ISSB advances in developing a global base of sustainability disclosures

In August, the IFRS Foundation (International Financial Reporting Standards Foundation), responsible for the governance of the International Accounting Standards Board – IASB, which edits international accounting standards (IFRS and IAS), announced the consolidation of the recently created ISSB (International Sustainability Standards). Board) with the VRF (Value Reporting Foundation), as had already happened in February with the CDSB (Climate Disclosure Standards Board). These consolidations follow the Foundation's commitment, announced on the occasion of COP26, to develop a consolidated global base of sustainability disclosures, which has received full support from international and multilateral organizations. 

To talk about the implications of these initiatives and their possible developments, we interviewed Amaro Gomes, member of the Expert Council of DEEP ESG, former Board Member of the IASB, former Head of the Department of Regulation of the Financial System of the Central Bank of Brazil and former Secretary of State for the Coordination and Governance of State Enterprises (Brazil).

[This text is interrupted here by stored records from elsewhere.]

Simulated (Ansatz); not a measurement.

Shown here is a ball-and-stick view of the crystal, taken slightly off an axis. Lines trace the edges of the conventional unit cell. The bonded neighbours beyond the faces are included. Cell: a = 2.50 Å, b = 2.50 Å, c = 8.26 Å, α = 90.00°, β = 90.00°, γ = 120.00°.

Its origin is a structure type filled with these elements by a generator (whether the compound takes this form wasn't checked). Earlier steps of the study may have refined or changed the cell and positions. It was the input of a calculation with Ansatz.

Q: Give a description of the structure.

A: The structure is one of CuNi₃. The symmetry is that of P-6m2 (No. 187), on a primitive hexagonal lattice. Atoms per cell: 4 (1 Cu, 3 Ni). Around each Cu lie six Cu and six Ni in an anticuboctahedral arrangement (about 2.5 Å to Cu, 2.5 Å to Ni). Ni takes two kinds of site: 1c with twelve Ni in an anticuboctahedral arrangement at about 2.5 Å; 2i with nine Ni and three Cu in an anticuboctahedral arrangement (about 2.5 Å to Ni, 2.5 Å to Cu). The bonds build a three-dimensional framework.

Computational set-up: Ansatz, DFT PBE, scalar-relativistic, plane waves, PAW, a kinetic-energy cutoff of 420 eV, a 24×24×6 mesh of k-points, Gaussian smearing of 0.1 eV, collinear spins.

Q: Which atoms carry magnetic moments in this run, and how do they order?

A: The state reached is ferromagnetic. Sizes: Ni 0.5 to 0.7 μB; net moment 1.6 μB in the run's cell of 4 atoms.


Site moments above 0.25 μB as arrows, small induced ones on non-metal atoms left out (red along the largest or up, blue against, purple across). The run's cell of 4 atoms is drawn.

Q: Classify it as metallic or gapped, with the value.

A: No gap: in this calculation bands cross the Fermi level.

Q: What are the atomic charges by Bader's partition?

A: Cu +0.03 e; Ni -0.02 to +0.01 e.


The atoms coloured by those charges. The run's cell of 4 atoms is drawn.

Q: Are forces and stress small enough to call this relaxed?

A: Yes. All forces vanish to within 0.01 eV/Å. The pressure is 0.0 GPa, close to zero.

like mr. Do you see progress in the ISSB's work towards developing a comprehensive global base of sustainability disclosures?

Amaro Gomes: “The ISSB is a very recent body – its creation was announced at the end of 2021. We are seeing a very significant and very rapid advance in its structuring. A relatively unusual advance for an international body. Today, less than a year after the announcement of its constitution, the ISSB is complete in terms of number of members, benefiting from the professionals who made up the organizations already integrated into it, with particular emphasis on the VRF and CDSB. The ISSB received around 1,300 statements referring to its draft statements and is continuing its objective of publishing, by the end of 2022, its first statements focusing on climate risks”.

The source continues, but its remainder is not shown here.